There is simply so much stuff to do in this game. Between bouts of alien carnage, smaller quests appear. You might have to use a fire truck to out a burning village. You might have to drive a soviet chemical transport train (while under fire) to prevent the local populace from becoming zombies. Later on, you will probably end up using a combine harvester to pulp said zombies into green goo. In the desert, native Americans will provide you with wisdom that will eventually result in your piloting a flying saucer from Area all the graphical splendour the N64 can muster.

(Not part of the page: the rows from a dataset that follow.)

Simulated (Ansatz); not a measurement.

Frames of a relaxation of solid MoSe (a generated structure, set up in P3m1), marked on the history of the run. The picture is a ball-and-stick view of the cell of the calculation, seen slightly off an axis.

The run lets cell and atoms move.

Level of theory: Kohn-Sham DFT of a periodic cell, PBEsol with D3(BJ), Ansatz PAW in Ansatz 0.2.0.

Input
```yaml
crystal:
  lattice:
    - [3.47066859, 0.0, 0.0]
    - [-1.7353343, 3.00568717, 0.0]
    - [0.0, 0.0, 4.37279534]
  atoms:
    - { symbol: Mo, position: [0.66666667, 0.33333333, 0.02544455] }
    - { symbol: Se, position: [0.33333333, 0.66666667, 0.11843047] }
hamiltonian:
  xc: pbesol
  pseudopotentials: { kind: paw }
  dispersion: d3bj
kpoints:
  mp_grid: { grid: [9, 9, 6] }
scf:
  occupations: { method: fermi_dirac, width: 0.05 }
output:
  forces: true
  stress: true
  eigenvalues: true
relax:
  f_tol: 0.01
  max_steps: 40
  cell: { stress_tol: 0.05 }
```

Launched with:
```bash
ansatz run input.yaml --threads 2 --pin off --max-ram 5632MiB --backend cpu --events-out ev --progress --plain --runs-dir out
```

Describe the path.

Ah, the graphics. Even when this game came out, its release had been so delayed that it already looked dated. Everything is fuzzy. 'Fogging', the age-old N64 trick of having things that are faraway fade into mist, is very apparent. Seriously, Adam can't see two feet ahead of him. His own nose disappears into the pea-souper that's an inch from his face. (I still prefer this technique to that used in some of the early PS1 games, where scenery just 'popped' into view). It's as if the designers were bursting with so many awesome ideas that they forgot the actual capabilities of the N64. No wonder everything looks a little tired. That little grey Body Harvest cartridge is probably so stuffed to the gills that it's about to vomit its chips all over my copy of Banjo-Kazooie. Good enough for it.

The verdict, many years on? Still an absolutely spiffing game. If it sounds like the company responsible (DMA, soon to become Rockstar) was more ambitious that the hardware available allowed them to be, then I respect them all the more for it. Ambition beyond means is a precious commodity in today's world, gaming or otherwise.